Violet – last perceivable color before the unknown

In Meg Stuart’s citing of herself: “often I say to my dancers: Your body is not yours.”2 (link) lingers a resonance quite close to Spinoza’s ”what the body can do” – “the body itself, merely from the laws of its own nature alone, can do many things, at which the mind marvels.”3

Stuart’s 2011 piece ‘Violet’ reminds of excessive body exploration as also obvious in some footage scenes of the recently released memorial film that show the nervous power of the adamant dancer Tania Liedtke after her accidental death in 2007. But it is Stuart’s basic decision to build on the abstraction of bodily features which lead to the unique experience of that piece under the specified title. The choosing of the title as the name of a color that is close to the outer range of the color spectrum appears thus rather appropriate to describe something that somehow is known for being there, but cannot really be perceived or grasped. Well, in fact it even points out that, what we see in this piece, is still within the visible spectrum.

The work is an energetic dance or better movement piece, that through a bodily ‘voicing’(a sort of toning) of the five dancer’s gestures tries to express the furious power of a storm. Stuart describes that the challenge of the piece has been to strip movements down to abstraction, though to avoid an analytical approach but to enforce and communicate instead a sort of ‘rock ‘n roll’ feeling. And still this description sounds as paradox as the task is itself.

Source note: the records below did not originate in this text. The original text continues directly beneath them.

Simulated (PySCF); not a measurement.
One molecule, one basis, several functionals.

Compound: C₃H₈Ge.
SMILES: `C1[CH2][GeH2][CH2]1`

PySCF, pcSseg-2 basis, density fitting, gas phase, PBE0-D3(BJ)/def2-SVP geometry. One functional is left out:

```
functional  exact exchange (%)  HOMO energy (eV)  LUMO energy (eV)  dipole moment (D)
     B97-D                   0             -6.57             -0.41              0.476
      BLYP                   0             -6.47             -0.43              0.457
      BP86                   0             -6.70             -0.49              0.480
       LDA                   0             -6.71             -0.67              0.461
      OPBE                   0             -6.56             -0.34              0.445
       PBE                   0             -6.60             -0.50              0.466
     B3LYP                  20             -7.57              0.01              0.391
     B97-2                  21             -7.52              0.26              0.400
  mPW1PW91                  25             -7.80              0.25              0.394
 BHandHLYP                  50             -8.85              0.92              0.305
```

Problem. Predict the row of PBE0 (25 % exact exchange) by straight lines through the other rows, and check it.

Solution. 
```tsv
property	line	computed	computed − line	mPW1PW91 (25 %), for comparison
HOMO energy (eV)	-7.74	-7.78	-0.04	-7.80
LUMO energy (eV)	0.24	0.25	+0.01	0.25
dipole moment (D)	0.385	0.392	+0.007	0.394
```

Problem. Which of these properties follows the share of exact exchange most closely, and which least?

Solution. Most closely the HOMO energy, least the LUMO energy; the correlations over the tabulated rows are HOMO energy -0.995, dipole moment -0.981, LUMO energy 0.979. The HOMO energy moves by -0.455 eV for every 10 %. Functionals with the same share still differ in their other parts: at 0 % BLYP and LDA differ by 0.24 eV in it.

Meg Stuart / Damaged Goods, 'Violet'
Meg Stuart / Damaged Goods, ‘Violet’
The piece starts with almost imperceptible tiny gestures. Each of the five dancers, which are lined up in front of a wall slowly finds into her/his own set of movements: shaking the fingers, moving the arms, elapsing into convulsions, .. These singular moves seem to detach the executing body part – the arm, the fingers, movements of the torso – from the figure of a dancing body, and thus translate quite unfamiliar into the intuitive movement vocabulary of the audience. As the journalist Hans-Maarten Post writes:“.. wait: did I just see one hand move a little bit? No. Yes. Yes I did. It looks as if these bodies are defrosting. An arm is raised. A head moves. A torso is turning slightly. But still those feet stay firmly rooted. Those legs aren’t moving. The movements become more intense. I think by myself: I’ve never known that the upper part of the body can do that many things, without having to involve the lower part.”4 (link) Spinoza recalled.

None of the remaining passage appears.